The first surviving B-class station was 2UE, which went to air on 26 January 1925. Cecil V Stevenson was paid a shilling for a short talk by the butcher next to his house in Sydney’s Maroubra, almost certainly the first advertisement on Australian radio. Another early B-class station was 5DN, with broadcasts from the Adelaide home of the business owner EJ Hume (pictured right).

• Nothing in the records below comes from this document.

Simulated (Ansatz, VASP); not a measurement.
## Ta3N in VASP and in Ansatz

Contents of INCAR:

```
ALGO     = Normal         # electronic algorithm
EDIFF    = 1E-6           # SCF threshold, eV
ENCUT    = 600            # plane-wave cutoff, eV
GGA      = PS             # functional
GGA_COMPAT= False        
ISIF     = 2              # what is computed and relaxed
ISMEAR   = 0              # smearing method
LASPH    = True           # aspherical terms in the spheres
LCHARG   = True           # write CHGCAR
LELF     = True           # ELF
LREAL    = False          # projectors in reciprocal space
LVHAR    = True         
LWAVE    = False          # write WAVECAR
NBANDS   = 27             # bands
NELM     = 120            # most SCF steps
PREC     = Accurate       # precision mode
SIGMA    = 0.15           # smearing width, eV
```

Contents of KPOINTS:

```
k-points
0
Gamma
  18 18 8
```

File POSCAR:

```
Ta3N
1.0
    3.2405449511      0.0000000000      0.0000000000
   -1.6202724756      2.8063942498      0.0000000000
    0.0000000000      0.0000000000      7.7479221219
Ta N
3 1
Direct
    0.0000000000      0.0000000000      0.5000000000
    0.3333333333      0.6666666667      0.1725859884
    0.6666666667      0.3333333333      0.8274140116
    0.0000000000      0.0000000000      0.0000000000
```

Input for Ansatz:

Music dominated Australian radio programming, and talks and actuality broadcasts were also heard. Live descriptions of sporting events, including horseracing, cricket and boxing, were popular and cheap to produce. The Theosophical Society launched 2GB, with a more powerful transmitter than most commercial stations, in Sydney in 1926. Spiritualists readily appreciated the possibilities of wireless, with Fisk amongst those who imagined that ‘radio science may solve the problem of communication with the dead’.

 

Going national

A principal challenge was how to make the fledgling Australian system genuinely national. If broadcasting held the promise of uniting the mother country and the far-flung dominions into the imperial family, as Fisk and other wireless proponents hoped, it could also connect metropolitan and outback citizens into the national family. With B-class stations still a residual category, new licences were put on hold while a Royal Commission into Wireless was held in 1927. The following year, the government announced its intention to nationalise the A-class stations; in 1932, these 12 stations formed the basis of the Australian Broadcasting Commission (ABC). Closely modelled on the BBC, it was a thoroughly imperial artefact, designed as an independent corporation, governed by a board of commissioners and financed solely by licence fees.

B-class (or ‘commercial’, as they preferred to be known) stations were allowed to continue, with ownership of many of them passing into the hands of newspaper, religious and political interests. The Postmaster-General’s Department (PMG) also awarded some new licences. Commercial stations relied heavily on importing American transcription discs containing music, dramas and even advertisements.

Many Australian stations had ‘Uncles’ and ‘Aunts’ – homely, comforting and wise personalities who appealed to child and adult listeners. These personalities frequently headed the clubs that began emerging attached to stations (especially commercial ones). The clubs often had upbeat names, such as the 2GB Happiness Club and the 3DB Smile Away Club, designed to help cast aside the gloom of the Great Depression. Radio clubs and stations sponsored community events, made birthday calls to children, and hosted community singing concerts and excursions.

 

Smile Away Club promo broadcast on Radio 3DB, c1930. NFSA title: 407188

By 1935, Australia had more than 60 commercial stations  plus the ABC, forcing the government to adjust their wavelengths to avoid interference. In November 1937, the PMG issued Australia’s one-millionth licence, meaning that two of every three homes now had a radio set. Tellingly, only 38 per cent of the licences were in country areas. What one radio periodical referred to as the ‘“worldwide” wireless system’ was now a fixture of Australian life, well before the World Wide Web.

 

Bridget Griffen-Foley is a Professor in the Centre for Media History at Macquarie University, and the author of Changing Stations: The Story of Australian Commercial Radio (UNSW Press, 2009).

 

Sources

Counihan, Mick 1982 ‘The formation of a broadcasting audience: Australian radio in the twenties’, Meanjin, no. 41.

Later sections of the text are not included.